Now that I’ve accepted the fact that they’re not trying to capture the wit of the book (the only amusing thing in this week’s episode was William suddenly sporting a thick moustache – and actually it looked pretty good), I’m enjoying this series more and more. This week’s instalment was very claustrophobic, taking place mainly in the Rackham house, and for the most part consisted of characters going up and down stairs, but it contained some of the most gripping drama I expect I’ll see on TV this year (the fact that Mad Men’s not going to be on at all this year may have something to do with that, although I have high hopes for the new series of Dr Who, and will once again be covering that for the site).

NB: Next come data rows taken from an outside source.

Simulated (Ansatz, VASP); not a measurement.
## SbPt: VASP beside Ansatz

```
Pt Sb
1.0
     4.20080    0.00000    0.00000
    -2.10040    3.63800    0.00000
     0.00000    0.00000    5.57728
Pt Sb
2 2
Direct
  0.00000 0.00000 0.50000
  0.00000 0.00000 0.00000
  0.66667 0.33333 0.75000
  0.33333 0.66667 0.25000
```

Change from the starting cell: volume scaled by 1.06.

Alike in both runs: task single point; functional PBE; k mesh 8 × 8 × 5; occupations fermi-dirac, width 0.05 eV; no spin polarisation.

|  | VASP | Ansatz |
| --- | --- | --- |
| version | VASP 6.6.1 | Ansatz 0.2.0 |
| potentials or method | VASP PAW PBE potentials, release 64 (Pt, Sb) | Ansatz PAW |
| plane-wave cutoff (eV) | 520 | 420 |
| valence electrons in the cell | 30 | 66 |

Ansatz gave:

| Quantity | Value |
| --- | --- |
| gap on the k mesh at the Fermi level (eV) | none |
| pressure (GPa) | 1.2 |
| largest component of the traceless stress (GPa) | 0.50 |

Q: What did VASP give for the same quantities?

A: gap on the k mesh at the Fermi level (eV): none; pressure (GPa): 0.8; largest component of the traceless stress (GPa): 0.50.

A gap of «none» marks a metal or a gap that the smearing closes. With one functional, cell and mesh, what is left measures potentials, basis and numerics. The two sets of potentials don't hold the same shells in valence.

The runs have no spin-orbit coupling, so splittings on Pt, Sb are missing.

Plot-wise there was even less going on this week than in the first two – Sugar moved into William’s house as his daughter’s governess, and Agnes got worse and worse until plans were made to have her committed, and Sugar took decisive action to save Agnes from her fate (whether this was the right decision or not remains to be seen). But that didn’t really matter, instead it was more a portrait of a group of people stuck in a very sad situation, and nobody was actually to blame – not even Dr Curlew, who may be creepy and is very-likely to be a molester but did seem to have Agnes best interests in mind, or at least William’s, when suggesting that she be taken to an asylum. The sex scene between William and his sedated wife was horrifying, but I think the programme did do its best to make him as sympathetic as possible – I certainly got the impression that he was a man devoted to his wife but had been worn down by eight years (or more) of her behaviour. And between his pleading that Sugar assure him that he was ‘not a monster’ and his getting mugged on one of the few occasions when he did leave the house, it’s not like he got through the episode unscathed. In fact the only character to come out of the episode particularly badly was Miss Cleave, the member of staff previously in charge of looking after Sophie, the Rackham’s daughter, who was barely even in the programme and yet still managed to make a very bad impression, probably down to her referring to Sophie, in the child’s earshot, that she was merely a ‘well meaning thing… not stupid but easily distracted’.
Once again, the episode looked fantastic. It may have taken place mostly indoors, or at night, so there were no opportunities for breathtaking visuals like the lavender fields in the previous episode, but it was all nicely shot – in particular the repeated shots of Sugar opening the shutters to Sophie’s bedroom reminded me of the Vilhelm Hammershøi painting in the National Gallery. While I could have done without the use of jump cuts again (mostly they seem to be used in the bedroom scenes), I was pleased to note that they’ve dropped the technique of people staring creepily at the camera – the closest that we got to it was there being a few close ups of wealthier types deliberately looking past the camera at the start of the episode, but both Sugar and William’s brief trips to the slums were notable for the lack of eye contact. The music was also quite interesting – the weird synthesised vocals buried in the mix during the scene where Agnes tried to crawl her way out of her room (an image which in itself brought back oddly disturbing memories of Ring) made me think that the composer, Cristobal Tapia de Veer, had been listening to a lot of M83, although, after listening to some of it on the web, unfortunately this influence doesn’t seem to spread to his other work. The episode also had quite an interesting structure to it, with Sugar and Agnes in many ways swapping positions over the episode – at the start Sugar prepared to leave behind the streets of London once and for all by packing her things and cutting her hair (so that it resembled a weird cornish pasty when it was done up) and she didn’t do any work on her novel throughout the episode, while Agnes decided to become a writer so the world could know about her dreams of ‘the convent’ and by the end of the episode was also cutting her hair and packing her bags to leave the house and get out into the city. Oh, and Sugar seemed to be the one who had a bad turn of health towards the end – presumably all the vomiting she was doing means that she’s pregnant.
Although I’ve not covered quite a few plot strands (such as most things relating to Sophie), I’m going to leave this review here, just so it has more chance of being uploaded in time for the next episode, what with the excessive amount of bank holidays coming up that might get in the way. Also I’m getting the impression that I’m the only person watching this show. But, as ever, I’d be more than happy to discuss other details in the comments section.